Companies often grapple with security frameworks as if it were a deeply theological question.
Maybe you are a US multinational that has inherited NIST based controls but your clients want a certification of compliance which the NIST 800-53 cannot provide. Maybe you are an organisation who’s deeply technical experts reject broad-based controls in favour of highly specific and applicable ones.
But the theological discussions on which is best and most appropriate for an organisation expose a basic misunderstanding in the scope of these two frameworks.
ISO 27001 and NIST 800-53 are not mutually exclusive. In fact, quite the opposite is true.

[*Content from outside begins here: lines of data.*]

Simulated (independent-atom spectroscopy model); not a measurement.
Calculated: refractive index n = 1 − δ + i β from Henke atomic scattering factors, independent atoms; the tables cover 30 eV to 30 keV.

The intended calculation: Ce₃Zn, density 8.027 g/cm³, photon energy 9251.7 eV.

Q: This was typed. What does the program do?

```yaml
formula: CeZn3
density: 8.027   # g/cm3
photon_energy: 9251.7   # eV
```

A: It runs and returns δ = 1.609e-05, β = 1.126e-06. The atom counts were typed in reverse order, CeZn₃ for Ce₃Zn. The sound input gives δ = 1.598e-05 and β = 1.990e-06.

You can adopt both and get the best from both worlds by exploiting the synergy between these two frameworks and many other frameworks and control sets besides.
Frameworks are not equal
ISO 27001 is not about controls. It is about creating and managing an ISMS. An Information Security Management System. It is a framework for managing a set of controls to mitigate security risks. A method for ensuring that the organisation is constantly on top of its game, regardless of the detailed controls that actually sit within the framework.
As a result, the 114 generic controls in Appendix A of the ISO 27001 are designed to be broad and essentially applicable to all, in some shape or form.
NIST 800-53 on the other hand is a set of security controls that constitute best practice, that has been collected and evolved over time. Over 250 security controls sit within the NIST 800-53r4 framework, so it is clearly at a more detailed level of construction than the Appendix A controls.
NIST 800-53 is however a voluntary scheme and has no certification or accreditation basis. Much of the demand for security controls is not just to mitigate the security risks of an organisation, but to be seen to be mitigating the security risks as an organisation, to your clients and regulators.
Not one or the other, but both
What if you could take the certification and assurance of external review provided by ISO 27001, but marry it with the deeper control sets of NIST 800-53 and others (OWASP, SANS, etc)?
Well you can. There is absolutely nothing stopping you doing that.
This is the basis of the misunderstanding with ISO 27001. Organisations and practitioners assume that they are wedded to the 114 controls, and must comply with them regardless of their applicability to the organisation’s requirements.
On the contrary, expanding the 114 controls to add specific, detailed controls that are required to mitigate security risks is exactly the intended purpose of ISO 27001. The ISO 27001 is very clear that by completing the Statement of Applicability (SoA), you can remove controls that are not in scope for your organisation. What is less clearly defined is that you can do the exact opposite as well. You can add custom controls to the SoA, that you believe are required to mitigate a risk uncovered by your risk assessments.
In this way, you can add whatever controls you want into the SoA, from any source, on the basis that you believe it is the correct control to mitigate the risk presented to you in the risk assessments.
Peace treaty at hand
To get the best out of both frameworks, you should create an ISMS under ISO 27001 and certify it. This provides your organisation with externally validated assurance of your controls environment. Underneath this ISMS, you can insert any applicable controls that you believe to be required to mitigate your risks. From any source. You will need to update your SoA to explain why controls are in and why controls are out, but this is all that is required.
This will allow you to add controls from OWASP top 10, SANS, the CMMC, the NIST CSF, NIST 800-53 and the list goes on and on.
Time for an Example: Access Control
Let’s assume your organisation delivers a number of web services and develops its own web service applications. Your security experts like more specific controls and you want to incorporate some of those mitigating controls into your ISMS.
- Within NIST 800-53r4 that would be: AC-1 to AC-25 (Access Control)
- In OWASP top ten: C7 (Access Control)
- In NIST CSF: PR.AC-1 to PR.AC-5 (Protect/Access Control)
OWASP C7 (5) is an explicit control that requires that access roles are not hardcoded within applications.
This control has no direct mapping within the 114 Appendix A controls in ISO 27001. We want to add this control because this risk was flagged as requiring mitigation in our risk assessment.
Simply add a new control under A.9 (Access Control) within your ISO 27001 Statement of Applicability to make 115 controls in total. Explain in the SoA why this new control is there and what it is intended to control.
It is really that simple. No security fundamentalism. No compromises. Everyone gets their requirements for controls put in place. The management get a certificate that they can wave at clients and regulators that their security framework has been externally tested and assured. The security experts get their favourite controls added.
As long as your risk assessment deems a control to be required to mitigate a risk, you can add whatever control you want to the SoA. From any source.